Representative Skylines using Threshold-based Preference Distributions
Venue
International Conference on Data Engineering (ICDE) (2011)
Publication Year
2011
Authors
Atish Das Sarma, Ashwin Lall, Danupon Nanongkai, Richard J. Lipton, Jim Xu
BibTeX
Abstract
The study of skylines and their variants has received considerable attention in
recent years. Skylines are essentially sets of most interesting (undominated)

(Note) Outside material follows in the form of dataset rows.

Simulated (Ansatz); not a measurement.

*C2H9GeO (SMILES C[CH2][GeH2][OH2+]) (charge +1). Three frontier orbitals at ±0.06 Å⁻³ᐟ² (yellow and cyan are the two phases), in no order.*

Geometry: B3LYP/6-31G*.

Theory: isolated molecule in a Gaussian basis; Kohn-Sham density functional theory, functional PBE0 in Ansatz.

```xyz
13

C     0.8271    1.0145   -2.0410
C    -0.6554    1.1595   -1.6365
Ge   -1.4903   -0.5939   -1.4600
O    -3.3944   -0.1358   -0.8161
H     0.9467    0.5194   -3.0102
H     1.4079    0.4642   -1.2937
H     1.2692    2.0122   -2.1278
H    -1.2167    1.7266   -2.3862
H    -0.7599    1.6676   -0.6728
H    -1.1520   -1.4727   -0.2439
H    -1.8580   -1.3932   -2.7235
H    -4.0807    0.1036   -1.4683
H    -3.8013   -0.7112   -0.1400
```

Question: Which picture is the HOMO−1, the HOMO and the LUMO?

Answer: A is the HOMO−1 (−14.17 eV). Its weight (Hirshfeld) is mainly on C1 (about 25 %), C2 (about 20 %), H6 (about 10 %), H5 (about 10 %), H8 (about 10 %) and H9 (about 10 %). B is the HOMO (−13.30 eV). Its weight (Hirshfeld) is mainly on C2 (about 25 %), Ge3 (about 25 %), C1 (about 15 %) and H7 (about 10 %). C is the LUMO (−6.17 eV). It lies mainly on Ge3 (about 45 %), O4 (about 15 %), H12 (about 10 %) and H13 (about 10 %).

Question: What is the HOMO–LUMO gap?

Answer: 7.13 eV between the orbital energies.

tuples in a database. However, since the skyline is often very large, much research
effort has been devoted to identifying a smaller subset of (say k) “representative
skyline” points. Several different definitions of representative skylines have been
considered. Most of these formulations are intuitive in that they try to achieve
some kind of clustering “spread” over the entire skyline, with k points. In this
work, we take a more principled approach in defining the representative skyline
objective. One of our main contributions is to formulate the problem of displaying
k representative skyline points such that the probability that a random user would
click on one of them is maximized. Two major research questions arise naturally
from this formulation. First, how does one mathematically model the likelihood with
which a user is interested in and will “click” on a certain tuple? Second, how does
one negotiate the absence of the knowledge of an explicit set of target users; in
particular what do we mean by “a random user”? To answer the first question, we
model users based on a novel formulation of threshold preferences which we will
motivate further in the paper. To answer the second question, we assume a
probability distribution of users instead of a fixed set of users. While this makes
the problem harder, it lends more mathematical structures that can be exploited as
well, as one can now work with probabilities of thresholds and handle cumulative
density functions. On the theoretical front, our objective is NP-hard. For the case
of a finite set of users with known thresholds, we present a simple greedy
algorithm that attains an approximation ratio of (1 − 1/e) of the optimal. For the
case of user distributions, we show that a careful yet similar greedy algorithm
achieves the same approximation ratio. Unfortunately, it turns out that this
algorithm is rather involved and computationally expensive. So we present a
threshold sampling based algorithm that is more computationally affordable and, for
any fixed epsilon > 0, has an approximation ratio of (1 − 1/e − epsilon). We
perform experiments on both real and synthetic data to show that our algorithm
significantly outperforms previously proposed approaches.